When Elon Musk Turned Blue nytimes.com

Kate Conger and Ryan Mac, in an excerpt from their forthcoming book “Character Limit” published in the New York Times:

Mr. Musk’s fixation on Blue extended beyond the design, and he engaged in lengthy deliberations about how much it should cost. Mr. [David] Sacks insisted that they should raise the price to $20 a month, from its current $4.99. Anything less felt cheap to him, and he wanted to present Blue as a luxury good.

[…]

Mr. Musk also turned to the author Walter Isaacson for advice. Mr. Isaacson, who had written books on Steve Jobs and Benjamin Franklin, was shadowing him for an authorized biography. “Walter, what do you think?” Mr. Musk asked.
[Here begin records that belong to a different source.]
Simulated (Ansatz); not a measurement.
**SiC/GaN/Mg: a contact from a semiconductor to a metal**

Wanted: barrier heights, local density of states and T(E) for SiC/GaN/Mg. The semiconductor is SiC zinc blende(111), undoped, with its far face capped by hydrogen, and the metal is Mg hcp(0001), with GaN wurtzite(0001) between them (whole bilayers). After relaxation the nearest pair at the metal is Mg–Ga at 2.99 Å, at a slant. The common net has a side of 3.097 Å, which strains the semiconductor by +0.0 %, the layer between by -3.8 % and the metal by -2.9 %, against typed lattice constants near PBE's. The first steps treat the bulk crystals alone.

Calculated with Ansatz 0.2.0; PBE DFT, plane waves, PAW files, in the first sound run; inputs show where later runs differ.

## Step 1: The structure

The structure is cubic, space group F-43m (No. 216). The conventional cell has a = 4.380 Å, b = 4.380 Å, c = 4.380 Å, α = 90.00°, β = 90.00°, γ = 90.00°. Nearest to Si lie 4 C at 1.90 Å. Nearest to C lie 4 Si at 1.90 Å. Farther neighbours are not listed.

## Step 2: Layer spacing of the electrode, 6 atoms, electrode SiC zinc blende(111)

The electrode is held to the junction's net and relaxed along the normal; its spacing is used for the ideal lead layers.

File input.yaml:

“This should be accessible to everyone,” Mr. Isaacson said, no longer just the fly on the wall. “You need a really low price point, because this is something that everyone is going to sign up for.”

I learned a new specific German word today as a direct result of this article: fremdschämen. It is more-or-less the opposite of schadenfreude; instead of being pleased by someone else’s embarrassment, you instead feel their pain.

This is humiliating for everyone involved: Musk, Sacks — who compared Twitter’s blue checkmarks to a Chanel handbag — and Jason Calacanis of course. But most of all, this is another blow to Isaacson’s credibility as an ostensibly careful observer of unfolding events.

Max Tani, of Semafor, was tipped off to Isaacson’s involvement earlier this year by a single source:

“I wanted to get in touch because we’re including an item in this week’s Semafor media newsletter reporting that you actually set the price for Twitter Premium,” I wrote to Isaacson in March. “We’ve heard that while you were shadowing Elon Musk for your book, he told Twitter staff that you had advised him on what the price should be, and he thought it was a good idea and implemented it.”

“Hah! That’s the first I’d heard of this. It’s not true. I’m not even sure what the price is. Sorry,” he replied.

This denial is saved from being a lie only by the grounds that Isaacson did not literally “set the price”, as Tani put it, on the subscription service. In all meaningful ways, though, it is deceptive.